As the same friend whose argument I cited above pointed out in a more recent conversation, Judges (and, I would add, managing partners and every other authority figure) are certainly capable of making the stakes clear (including jail time and fines for contempt of court, being fired or demoted, and so on). No sentient being living in a modern society is unaware of this. There is nothing wrong with mentioning it in class, I suppose, but imagining that there is a serious risk that Stanford's law students would act the same way in every context is simply silly.
Another friend, however, reminded me after reading my column that there is a second reason to question the claim that we have to force our students to "face the hard realities of life while they're in school," which in similar shorthand is: Can’t can become can. That is, even if I am wrong that every student is inherently capable of handling disagreeable arguments in different contexts and would automatically adjust to new circumstances and incentives, it is quite possible that allowing them time during school to grow thicker skin will get them to where they need to be as professionals.
This is the actual content of the much-mocked concept of a safe space. While critics claim that this merely delays (and possibly worsens) the pain of the acid bath of reality, it is possible that some people need time and a bit of latitude while they get there. To use a different metaphor, throwing someone into the deep end of the pool sometimes works, but when it fails, it fails catastrophically. And even when it does work, that does not mean that there were no kinder methods to reach the same result.

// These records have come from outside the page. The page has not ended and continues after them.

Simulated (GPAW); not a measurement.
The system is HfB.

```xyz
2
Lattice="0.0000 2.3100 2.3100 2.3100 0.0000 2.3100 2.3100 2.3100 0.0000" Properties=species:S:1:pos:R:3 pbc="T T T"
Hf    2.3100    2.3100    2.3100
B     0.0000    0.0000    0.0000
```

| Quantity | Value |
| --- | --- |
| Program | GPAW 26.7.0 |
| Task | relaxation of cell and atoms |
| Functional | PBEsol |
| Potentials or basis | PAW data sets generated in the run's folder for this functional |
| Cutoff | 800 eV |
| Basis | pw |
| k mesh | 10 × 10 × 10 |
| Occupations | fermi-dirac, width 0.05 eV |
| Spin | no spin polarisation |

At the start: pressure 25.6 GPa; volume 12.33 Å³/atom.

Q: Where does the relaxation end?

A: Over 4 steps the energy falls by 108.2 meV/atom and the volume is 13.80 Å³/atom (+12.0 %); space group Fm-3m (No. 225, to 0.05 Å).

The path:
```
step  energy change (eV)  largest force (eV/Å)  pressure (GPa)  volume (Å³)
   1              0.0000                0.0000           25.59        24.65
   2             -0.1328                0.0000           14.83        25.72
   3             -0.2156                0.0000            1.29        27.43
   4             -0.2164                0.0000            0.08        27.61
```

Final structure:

While that second reason might argue for some instruction during law school about professional behavior, it certainly does not mean that we have to wring our hands every time a student reacts viscerally to personally upsetting arguments. We teach professional responsibility in law school. A few minutes in that class devoted to saying that lawyers cannot act like they did as students is more than enough, although I suspect that most professors teaching such courses would think it a waste of time (as would their students).
Above, I argued that law schools (as part of our system of higher education) serve an important role in teaching students the importance of intellectual honesty. What else do we teach? In a conversation yesterday, one of my soon-to-graduate research assistants said that the biggest thing she has learned in law school is how much she does not know, and that everyone -- EVERYONE, especially the biggest gunners -- is in the same position. Some people know more than others on any particular topic, of course, but whereas many students enter law school imagining that they will be given "the answers" to the legal questions that they will study, in fact they will learn that "it depends." Otherwise, why would there need to be courts of appeal? If everything can be learned and regurgitated, and there is no ambiguity, then life would be simple. But it is not.
Law school, then, is best understood as simply another venue within higher education in which we do best by our students when we emphasize critical thinking skills and help to develop those skills. I had a classmate in my first-year section in law school who complained after class one day: "Instead of calling it 'Criminal Law,' this course should just be called 'Why the Professor is Smarter than the Supreme Court.'" When pressed, he declared that law school should give him the right answers, not delude him into thinking that he can challenge those answers. Now that is a student who needed to be educated!
That there are no true-in-all-contexts right answers, of course, does not mean that there are no wrong answers. The lawyers who argued, for example, that a Vice President can unilaterally refuse to count certified electoral votes were wrong -- so wrong that professional and other sanctions were and are appropriate. Being a critical thinker does not mean saying that anything goes or that every answer is as good as any other. It does require being willing to imagine that new facts or legal arguments could change what seemed like the best answer.
Do I care whether my Income Taxation students remember that, say, the Supreme Court has instructed us that a "gift" for income tax purposes flows from "detached and disinterested generosity" and arises from "affection, respect, admiration, charity or like impulses"? Of course not. I do want them to understand that those words are almost infinitely manipulable, which means that it is surprisingly easy to characterize many non-gifts as gifts. More broadly, I want them to approach every question with an appropriate degree of skepticism and to understand that simply accepting arguments from authority is wrong -- while also seeing that rejecting arguments merely because they are from authorities is just as misguided.
What I am not worried about is whether we are sending into the world a bunch of graduates who are too thin-skinned to understand reality or to adjust their behavior accordingly. I wrote last week that "we [law professors] need to get over ourselves just a bit," but that is not quite right. We need to remember that our core mission is truly important, but we must stop imagining that teaching proper comportment is our job. We are instilling habits of mind that last a lifetime, not lessons from Miss Manners.
The argument that universities' most important purpose is to teach critical thinking, by the way, is hardly original to me, yet it can be published without citation. How do I know that? Because I have been to law school.